This course report is provided by Thomas Bartscherer at Bard College Annandale and Ewa Atanassow at Bard College Berlin on a course taught simultaneously at both campuses in Spring 2017. Citizens of the World: Ancient, Modern, Contemporary was cross-listed with Experimental Humanities, and we are thrilled to share Professors Bartscherer and Atanassow’s pedagogical explorations!
This course was conceived in response to the call for proposals from Bard’s Center for Civic Engagement in Nov 2015, Teaching Global Citizenship, which aimed to link faculty and students on Bard campuses in various locations. We proposed to consider the topic of global citizenship from a historical and theoretical perspective, with a specific focus on the tensions between the particularity that characterizes membership in a given cultural and political community and the universality of the human condition.

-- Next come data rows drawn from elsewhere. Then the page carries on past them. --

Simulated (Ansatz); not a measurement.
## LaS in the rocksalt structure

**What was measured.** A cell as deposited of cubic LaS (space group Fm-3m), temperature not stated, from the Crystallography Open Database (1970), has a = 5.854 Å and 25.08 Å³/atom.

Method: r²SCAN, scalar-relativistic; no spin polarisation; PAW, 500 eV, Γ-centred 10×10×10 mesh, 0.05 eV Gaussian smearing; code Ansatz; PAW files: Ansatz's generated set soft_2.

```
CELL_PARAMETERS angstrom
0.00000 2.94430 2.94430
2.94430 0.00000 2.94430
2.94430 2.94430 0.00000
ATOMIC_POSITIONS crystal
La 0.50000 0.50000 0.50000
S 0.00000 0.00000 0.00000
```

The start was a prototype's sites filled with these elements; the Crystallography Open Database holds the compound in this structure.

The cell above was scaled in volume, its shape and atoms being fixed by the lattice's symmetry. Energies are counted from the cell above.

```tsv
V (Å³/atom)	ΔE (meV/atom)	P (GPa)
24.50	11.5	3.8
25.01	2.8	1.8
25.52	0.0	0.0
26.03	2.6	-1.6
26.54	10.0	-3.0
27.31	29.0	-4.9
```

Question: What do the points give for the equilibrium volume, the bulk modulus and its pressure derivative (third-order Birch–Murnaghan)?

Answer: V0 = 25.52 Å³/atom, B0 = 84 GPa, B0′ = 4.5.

The course we jointly composed—Citizens of the World: Ancient, Modern, Contemporary—examines the evolution of the concept of world citizenship, its philosophical and historical development and its political, moral, and psychological implications from antiquity to the present day. The course aims, among other things, to compare ideas about community in various regions and at different times, and to reflect on the nature and status of normative claims that may be thought to transcend cultural and political boundaries. The complete syllabus can be found HERE.
Alongside teaching a shared curriculum, we highlight the resonance between the content of the course and its form and procedures. Bringing together faculty and students from various origins to collaborate across international borders is a central feature of our shared inquiry into the meanings and possibility of global citizenship. In teaching the course, we have found that the challenges and opportunities associated with this cross-campus collaboration have enhanced the inquiry, and vice versa.
The collaboration began with extensive conversations, both electronically and in person, between the two instructors. We also consulted with faculty on both campuses who had taught the Global Citizenship course and/or who had expertise in related fields.
We decided to construct a common syllabus, so both groups of students would be reading the same texts at the same. We also developed a series of collaborative assignments, pairing students from each campus, and we have planned an inter-campus debate using live-streaming technology. Through these forums and assignments we explore in practice a microcosm of global community while we investigate in theory the concept of global citizenship.
Collaborative essay: the students are initially paired, one from each campus, to write a “collaborative essay.” First contact, via email, entails simple introductions. The students are then asked to collaborate on the writing of a single essay. They communicate via email, Google Docs, Skype, Facebook,etc. and develop together a response to the common prompt. Students take a variety of approaches, for example: combining their work into a single voice, exchanging and revising drafts; dividing the labor, with each student focusing on a different aspect of the essay; writing a Plato-style dialogue. The final product is uploaded to Google Classroom.
Individual essay and peer review: mid-semester, the original pairs are re-shuffled, so that for the second essay, each student works with a new partner. This time, students are given a common assignment to write individual essays, and then send a draft of the essay to their assigned partner for “peer review.” Students are given specific guidelines on how to approach the peer review. They are then asked to revise their original drafts in light of the review and to submit final drafts via Google Classroom.
Debates: students on each campus hold one internal debate. For this, each cohort works separately, deciding on a debate topic, separating into two groups, and debating one another. This prepares students for the inter-campus debate scheduled for the final week of the semester. For this debate, each team is comprised of students drawn from both campuses. The students work together over the internet in the week before the debate to prepare. The debate itself is conducted live over streaming video services.